Last year, a massive 583-square-kilometre (225-square-mile) chunk of the Pine Island Glacier - a vast section of ice that holds the West Antarctic ice sheet together - broke free, heading out into the ocean to eventually melt and raise sea levels across the world.
Now, new evidence from satellite imagery suggests that this break was caused by a rupture in the shelf 32 kilometres (20 miles) inland, indicating that the glacier is actually breaking apart from the inside, and not the periphery, as scientists had long suspected. And even worse - a second inland rift is now reportedly forming.
You can see another of these inland rifts in the image at the top of the page. This new rift has formed in the centre of the Pine Island Glacier over the past few months, indicating a worrying trend.
Researchers are now faced with predicting how massive shedding events like this will affect global sea levels in the future, which is crucial, when you consider that roughly half of the world's population lives near a coastline.
"It's generally accepted that it's no longer a question of whether the West Antarctic ice sheet will melt, it's a question of when," says researcher Ian Howat from Ohio State University.
"This kind of rifting behaviour provides another mechanism for rapid retreat of these glaciers, adding to the probability that we may see significant collapse of West Antarctica in our lifetimes."
So how does an ice shelf form a rift so far inland?
Well, it's quite simple: warm ocean water seeps into a crevasse inside the ice shelf, heating it up from underneath. Over time, this warm water cuts away more and more ice, working its way up into the hidden crevasse until it cuts a huge chunk of the sheet free.
"Rifts usually form at the margins of an ice shelf, where the ice is thin and subject to shearing that rips it apart. However, this latest event in the Pine Island Glacier was due to a rift that originated from the centre of the ice shelf and propagated out to the margins," Howat explains.
"This implies that something weakened the centre of the ice shelf, with the most likely explanation being a crevasse melted out at the bedrock level by a warming ocean."
This hypothesis is backed up by the fact that Howat's team found that the rift opened up inside one of the sheet's valleys.

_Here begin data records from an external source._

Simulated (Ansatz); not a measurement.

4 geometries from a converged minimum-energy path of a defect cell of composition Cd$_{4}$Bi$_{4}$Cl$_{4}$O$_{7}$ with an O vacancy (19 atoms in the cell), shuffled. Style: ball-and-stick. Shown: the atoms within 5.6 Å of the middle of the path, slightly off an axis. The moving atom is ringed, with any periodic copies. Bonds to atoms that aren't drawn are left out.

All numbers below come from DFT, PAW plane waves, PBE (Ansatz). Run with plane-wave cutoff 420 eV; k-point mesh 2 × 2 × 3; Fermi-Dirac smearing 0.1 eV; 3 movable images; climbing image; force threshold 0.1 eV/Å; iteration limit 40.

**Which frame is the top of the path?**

These valleys, which are dips where parts of the ice sheet lie lower than sea level, allow warm water to reach further inland underneath it, causing indentations to form on the surface as ice melts below.
"The really troubling thing is that there are many of these valleys further up-glacier," Howat said. "If they are actually sites of weakness that are prone to rifting, we could potentially see more accelerated ice loss in Antarctica."
The team was able to come to their conclusions thanks to data collected by the Landsat 8 satellite - a joint project between NASA and the US Geological Survey, launched in 2013 to monitor changes on Earth's surface.
Using this data, they were able to look for signs of the break that happened in 2015 - before the event occurred - coming across the rift formation in the process.
The team's discovery is crucial to our understanding of how the world's ice sheets are melting as our planet gets warmer and warmer.
According to the team, about half of the world's fresh water is locked in Antarctica and the Pine Island Glacier.
Along with its 'twin' - the Thwaites Glacier - these two glaciers are vital to keeping all this water trapped, because they block ice streams from the outer ocean.
This means that if both - or really, just one - gives way, a bunch of that trapped ice will drift out into warmer ocean waters where it will melt.
You can picture this by imagining a cup of water with a big ice cube on top of it - big enough to touch the water inside but too large to actually fit inside the glass's rim.
If this ice should melt, the water it releases will enter the glass, causing the water level to rise. This process happens a whole lot faster if the ice is broken up before it drops down, helping it to melt even quicker.
In real life, if that Antarctic 'ice cube' melts into our oceans, sea levels would rise an expected 3 metres (10 feet) across the globe, endangering many coastal cities like New York and Miami.
"We need to understand exactly how these valleys and rifts form, and what they mean for ice shelf stability," Howat explains. "We're limited in what information we can get from space, so this will mean targeting air and field campaigns to collect more detailed observations."
If the melting of the West Antarctic ice sheet really is an inevitability, we'll just have to hope that we can manage the consequences for life on Earth.
The team's work was published in Geophysical Research Letters.